- The Washington Times - Monday, May 8, 2006

The Democratic National Committee yesterday went to court to obtain Secret Service records of White House entry and exit logs on prominent Republican political figures with ties to former lobbyist Jack Abramoff, whose downfall has come to symbolize ethics shortcomings in the nation’s capital.

The DNC filed suit asking for Secret Service records related to five Abramoff associates whom DNC Chairman Howard Dean characterized as “central figures” in the “Republican culture of corruption.”

The five are conservative activist Grover Norquist; former Christian Coalition director and Bush campaign adviser Ralph Reed, now a candidate for lieutenant governor in Georgia; Michael Scanlon, who has pleaded guilty to bribery in the Abramoff investigation; former Bush procurement officer David Safavian, who has been charged with lying and trying to obstruct the investigation; and Patrick Pizzella, a Bush Labor Department appointee who was a lobbying partner with Abramoff on behalf of the Northern Mariana Islands.

Mr. Dean said the DNC filed suit “to compel the Bush administration to stop the stonewalling and finally be forthcoming with details regarding the White House’s level of involvement in the Abramoff scandal.”
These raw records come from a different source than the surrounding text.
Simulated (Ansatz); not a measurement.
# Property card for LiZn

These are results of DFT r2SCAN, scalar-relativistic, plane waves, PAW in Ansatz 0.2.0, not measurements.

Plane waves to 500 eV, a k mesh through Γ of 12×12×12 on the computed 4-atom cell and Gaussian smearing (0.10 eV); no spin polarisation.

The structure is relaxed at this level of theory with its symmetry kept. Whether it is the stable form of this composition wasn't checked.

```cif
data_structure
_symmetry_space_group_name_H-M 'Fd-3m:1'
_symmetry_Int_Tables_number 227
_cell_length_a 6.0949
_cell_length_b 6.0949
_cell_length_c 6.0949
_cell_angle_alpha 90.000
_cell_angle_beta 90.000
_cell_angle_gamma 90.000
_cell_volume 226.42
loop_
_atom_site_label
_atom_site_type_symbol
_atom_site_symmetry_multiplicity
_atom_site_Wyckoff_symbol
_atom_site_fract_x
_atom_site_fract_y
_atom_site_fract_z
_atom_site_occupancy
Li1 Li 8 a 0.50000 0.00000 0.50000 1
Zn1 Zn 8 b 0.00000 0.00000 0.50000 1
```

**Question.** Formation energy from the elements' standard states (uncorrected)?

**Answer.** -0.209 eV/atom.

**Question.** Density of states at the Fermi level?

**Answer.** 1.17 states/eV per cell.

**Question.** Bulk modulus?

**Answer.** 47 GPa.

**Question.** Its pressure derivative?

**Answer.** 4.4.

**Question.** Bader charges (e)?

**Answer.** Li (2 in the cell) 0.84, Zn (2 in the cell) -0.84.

White House press aide Erin Healy declined to respond to the suit or Mr. Dean’s comments and directed questions to the Secret Service. Secret Service spokesman Eric Zahren said he could not comment because the agency has not received official notification of the lawsuit.

The DNC suit follows a similar legal path as one brought against the Secret Service by the conservative public-interest group Judicial Watch that seeks access to White House logs detailing Abramoff’s visits to the White House since President Bush took office in 2001. A federal judge issued an order last month giving the Secret Service until tomorrow to produce those logs.